Allegro

The Musicians’ Voice

Volume CI, No. 3March, 2001

MEMBER URGES PROTESTS OF PBS REFUSAL TO LIST MUSICIAN CREDITS

To the Editor:

I was watching the jazz program on PBS and thought I saw Marty Napoleon playing piano with Louis Armstrong. Hoping to see if it was Marty, I waited for the credits. I was disappointed to see that none of the side musicians were listed in the credits. I was not surprised, as this practice has outraged me in the past, specifically on shows PBS has done on Louis Armstrong and Miles Davis.

Invariably, a major part of the message of the shows is the neglect of the musicians and their art forms, but PBS shows its hypocrisy in paying attention only to the stars.

I have tried to protest to them in the past, but have gotten brushed off. I am proposing to Allegro and its readers that we start a letter-writing and email-sending campaign to correct this injustice. Channel Thirteen’s address is: Thirteen Member & Viewer Relations, 450 West 33rd Street, NYC, NY 10001. Its email address is: membership@thirteen.org.

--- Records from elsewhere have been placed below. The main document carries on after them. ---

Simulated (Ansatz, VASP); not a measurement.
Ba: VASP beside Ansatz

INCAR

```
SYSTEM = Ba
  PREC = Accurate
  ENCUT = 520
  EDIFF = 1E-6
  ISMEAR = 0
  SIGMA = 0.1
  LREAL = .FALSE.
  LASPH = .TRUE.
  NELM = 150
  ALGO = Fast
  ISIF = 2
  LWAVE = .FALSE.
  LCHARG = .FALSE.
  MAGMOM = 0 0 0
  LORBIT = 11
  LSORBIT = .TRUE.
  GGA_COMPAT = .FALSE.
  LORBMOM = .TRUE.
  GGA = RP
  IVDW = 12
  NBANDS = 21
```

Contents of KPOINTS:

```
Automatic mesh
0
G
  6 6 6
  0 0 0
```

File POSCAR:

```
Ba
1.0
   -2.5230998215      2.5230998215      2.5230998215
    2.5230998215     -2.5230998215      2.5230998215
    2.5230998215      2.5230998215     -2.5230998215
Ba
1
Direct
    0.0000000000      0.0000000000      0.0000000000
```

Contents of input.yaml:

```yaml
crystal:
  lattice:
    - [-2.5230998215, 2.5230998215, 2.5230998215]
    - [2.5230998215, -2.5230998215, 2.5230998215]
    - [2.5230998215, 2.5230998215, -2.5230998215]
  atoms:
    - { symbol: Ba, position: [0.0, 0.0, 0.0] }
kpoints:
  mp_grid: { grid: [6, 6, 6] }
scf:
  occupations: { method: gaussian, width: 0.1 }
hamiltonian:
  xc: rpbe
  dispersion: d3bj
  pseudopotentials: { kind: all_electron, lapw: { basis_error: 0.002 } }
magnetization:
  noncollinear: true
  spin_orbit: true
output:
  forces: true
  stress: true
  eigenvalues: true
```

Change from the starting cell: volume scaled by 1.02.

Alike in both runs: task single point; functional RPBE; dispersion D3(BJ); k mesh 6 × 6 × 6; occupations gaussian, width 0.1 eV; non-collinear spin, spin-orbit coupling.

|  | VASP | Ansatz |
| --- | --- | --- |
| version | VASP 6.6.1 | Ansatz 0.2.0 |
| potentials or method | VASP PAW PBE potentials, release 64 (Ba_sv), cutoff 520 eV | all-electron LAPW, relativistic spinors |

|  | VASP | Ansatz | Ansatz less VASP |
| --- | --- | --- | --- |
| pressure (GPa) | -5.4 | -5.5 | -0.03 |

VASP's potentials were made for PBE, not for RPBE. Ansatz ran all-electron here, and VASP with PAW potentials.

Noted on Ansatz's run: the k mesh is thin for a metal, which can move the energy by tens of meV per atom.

I have, in the past, withheld my dues money and have explained the reason to the person soliciting me on the phone, but it has been futile. Perhaps if more of us complain, it will get results.

–Ethan Fein


ANOTHER MEMBER URGES SUPPORT OF WBAI

To the editor:

I’m happy that the February Allegro featured Tim Ouimette’s article, “Why 802 Members Have a Stake in Saving WBAI.”

As one who has lived half a lifetime abroad in a dozen counties – some with a measure of free press and some where the populace is used to reading between the lines for clarity – I am often struck by how complacent Americans are about our media.

Even so, my impression is that Americans, whatever our shortcomings, are head and shoulders above the corporate mass media in the value we place on fairness, democracy and brotherlyness. The advertising-funded media are only apparently humanistic and educated while they manage their choices of what news to cover, and how to bury the historical context in order to sell us comfortably to hell.

Consent is so thoroughly managed that most of us don’t know how, after World War II, the United States got into supporting European colonialism in Asia and Africa, and commercialism over humanity and happiness at home. WBAI may not have been able to stop the major media from supporting what was done to the peoples of Indochina – but it played a significant part in building the movement which terminated that butchery.

WBAI is a voice that speaks out for organized labor. It represents a very different view from that of the main media, beholden to corporate and two-party rule. If its voice is silenced, I believe that another will eventually take its place – but it will be far simpler and more effective to preserve WBAI and the modicum of pluralism it ensures, rather than hoping that the small differences between ABC, CBS, NBC and TIME-CNN will somehow be our society’s safeguard.

–Hank Nowak


SEEKING THE “LOST WORK” OF IRVING SCHLEIN

To the Editor:

Many of your readers probably remember my father, Irving Schlein (1905-1986), who was a longtime member of Local 802. He worked on Broadway for many years, as pianist, arranger and conductor with Kurt Weill, Cole Porter, Lerner and Lowe and others.

He was also a prolific classical composer, who studied at Juilliard and later with Aaron Copland. His compositions are now becoming interesting to a growing audience. Most of the music is still in manuscript form, but some CDs will soon be available. The reason I am writing is that many pieces are missing, because he sometimes gave original manuscripts to people, and we would like to locate as much of that music as possible.

These are a few specific lost pieces that I know of, with associated performers: Lois Wann performed his Sonatina for Oboe and Piano around 1948 at the Brooklyn Academy of Music. Others who played his music were Shephard Coleman (Cello Sonata), William Schoen (Viola Sonata), New York Flute Club, the Jewish Music Festival (in 1958, conducted by Maurice Levine) and Symphony No. 1, performed by the NBC Symphony Orchestra around 1949, conducted by Frank Black. There are also a missing set of 78 recordings of Jewish Folk Songs that he recorded for Decca “way back when.”

If any of you have manuscripts or know somebody else who might, please write to me at the following address (even if you would just like to share memories): Peter Schlein, 185 West End Ave., Apt. 27-R, New York, NY 10023, or email me at: peter.schlein@cern.ch

Thank you in advance for any help you can offer.